Below is an example of 'restop' section:
<!--restop--> <TABLE BORDER=0 WIDTH=100%> <TR> <TD>Search<BR>results:</TD> <TD><small>$(WE)</small></TD> <TD><small>$(W)</small></TD> </TR> </TABLE> <HR> <CENTER> Displaying documents $(first)-$(last) of total <B>$(total)</B> found. </CENTER> <!--/restop-->
RES - This section is used for displaying various information about every found document. The following meta symbols are used:
$(DU) Document URL
$(DT) Document Title
$(DR) Document Rating (as calculated by mnoGoSearch
$(DX) Document teXt (the first couple of lines to give an idea of what the document is about).
$(DC) Document Content-type (for example, text/html)
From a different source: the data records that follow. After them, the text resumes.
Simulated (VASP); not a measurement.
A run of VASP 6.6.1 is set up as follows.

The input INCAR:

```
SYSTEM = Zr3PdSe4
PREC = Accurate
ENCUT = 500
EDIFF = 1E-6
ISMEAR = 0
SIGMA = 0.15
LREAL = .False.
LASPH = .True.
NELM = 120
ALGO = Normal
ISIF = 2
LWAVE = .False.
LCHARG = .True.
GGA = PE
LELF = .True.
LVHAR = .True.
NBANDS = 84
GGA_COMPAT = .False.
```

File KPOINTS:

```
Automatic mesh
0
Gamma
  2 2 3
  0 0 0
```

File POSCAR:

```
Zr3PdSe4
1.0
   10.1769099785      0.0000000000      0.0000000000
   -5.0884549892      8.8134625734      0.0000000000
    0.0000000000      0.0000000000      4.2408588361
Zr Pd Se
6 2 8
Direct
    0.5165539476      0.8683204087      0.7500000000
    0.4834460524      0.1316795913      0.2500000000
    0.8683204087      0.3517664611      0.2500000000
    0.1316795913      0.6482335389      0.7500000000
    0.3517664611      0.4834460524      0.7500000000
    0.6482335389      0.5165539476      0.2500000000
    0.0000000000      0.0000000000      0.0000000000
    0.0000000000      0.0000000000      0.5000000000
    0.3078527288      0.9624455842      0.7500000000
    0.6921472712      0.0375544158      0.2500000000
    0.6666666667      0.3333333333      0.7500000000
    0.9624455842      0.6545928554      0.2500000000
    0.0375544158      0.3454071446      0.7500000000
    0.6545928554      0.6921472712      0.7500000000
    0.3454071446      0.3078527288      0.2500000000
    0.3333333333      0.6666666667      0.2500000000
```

$(DM) Document Last-Modified date
$(DS) Document Size (in bytes)
$(DN) Document Number (in order of appearance)
$(DD) Document Description (from META DESCRIPTION tag)
$(DE) if non empty $DD then $DD else $DX
$(DK) Document Keywords (from META KEYWORDS tag)
$(DY) Document category with links, i.e. /home/computers/software/www/
$(CL) Clone List (see section 'clone' for details)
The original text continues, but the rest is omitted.